Man Who Held Lions Captive for Entertainment Killed by Them

Published by Michelle Kretzer.

How many more ways do animals have to tell us that they aren’t ours to confine and use for our entertainment? This time, a man was killed by lions he kept in his “lion lodge” and profited from by selling “exclusive lion lectures, feedings and game drives for guests.”

Leon van Biljon owned and operated the Mahala View Lion Lodge near Pretoria, South Africa. He offered guests accommodations within the lion camp as well as encounters with three lions held there named Rambo, Nakita, and Katryn. He was reportedly repairing a fence inside the lion enclosure when at least one of the animals attacked. Neighbors reportedly shot at the lions to try to help Biljon, but he died from his injuries. A local police spokesperson told CNN, “The animals have been put down.”

While Biljon’s death is tragic, of course, so is the fact that three lions who didn’t want to be held at the Mahala View Lion Lodge in the first place also lost their lives. PETA receives report after report of incidents in which captive animals and those used for entertainment lash out in anger and frustration. They’re usually either physically punished or killed.

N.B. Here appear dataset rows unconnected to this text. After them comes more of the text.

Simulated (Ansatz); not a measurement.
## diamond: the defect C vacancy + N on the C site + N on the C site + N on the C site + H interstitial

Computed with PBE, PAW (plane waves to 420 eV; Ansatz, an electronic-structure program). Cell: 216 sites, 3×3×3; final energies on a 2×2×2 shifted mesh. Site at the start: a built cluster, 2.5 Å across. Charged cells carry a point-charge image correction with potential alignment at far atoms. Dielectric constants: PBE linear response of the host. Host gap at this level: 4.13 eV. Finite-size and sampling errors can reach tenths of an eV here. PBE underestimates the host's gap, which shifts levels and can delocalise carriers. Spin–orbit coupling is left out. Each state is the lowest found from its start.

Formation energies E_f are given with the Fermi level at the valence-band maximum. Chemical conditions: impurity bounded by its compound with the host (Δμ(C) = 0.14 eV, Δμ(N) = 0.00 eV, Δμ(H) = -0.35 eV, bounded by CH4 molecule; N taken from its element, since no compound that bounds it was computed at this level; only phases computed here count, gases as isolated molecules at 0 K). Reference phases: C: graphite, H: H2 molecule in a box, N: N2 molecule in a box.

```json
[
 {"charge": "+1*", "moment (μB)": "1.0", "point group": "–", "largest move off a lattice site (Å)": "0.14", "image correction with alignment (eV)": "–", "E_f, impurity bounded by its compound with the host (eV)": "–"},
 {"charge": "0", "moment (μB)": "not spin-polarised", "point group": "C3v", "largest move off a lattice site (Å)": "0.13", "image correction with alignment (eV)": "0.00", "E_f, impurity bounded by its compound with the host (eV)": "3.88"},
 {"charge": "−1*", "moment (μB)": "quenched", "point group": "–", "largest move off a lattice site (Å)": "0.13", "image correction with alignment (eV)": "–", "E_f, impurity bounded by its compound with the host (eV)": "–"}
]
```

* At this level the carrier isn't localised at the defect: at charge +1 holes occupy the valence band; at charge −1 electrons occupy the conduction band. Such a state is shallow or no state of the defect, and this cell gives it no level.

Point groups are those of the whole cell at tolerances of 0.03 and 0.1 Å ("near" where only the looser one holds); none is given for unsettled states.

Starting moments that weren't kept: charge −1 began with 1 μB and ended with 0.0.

But wildlife tourism is big business. People will pay top dollar to feed and take pictures with baby animals or “volunteer” with animals they’ve been told were “orphaned” or “rescued.” Generally, these animals are actually bred in deplorable conditions in captivity and taken from their mothers at an early age so that their captors can sell tourists on the idea that they’re “helping.” When the animals grow up, they’re frequently sold for canned hunting or their body parts are sold and used in ancient “remedies.”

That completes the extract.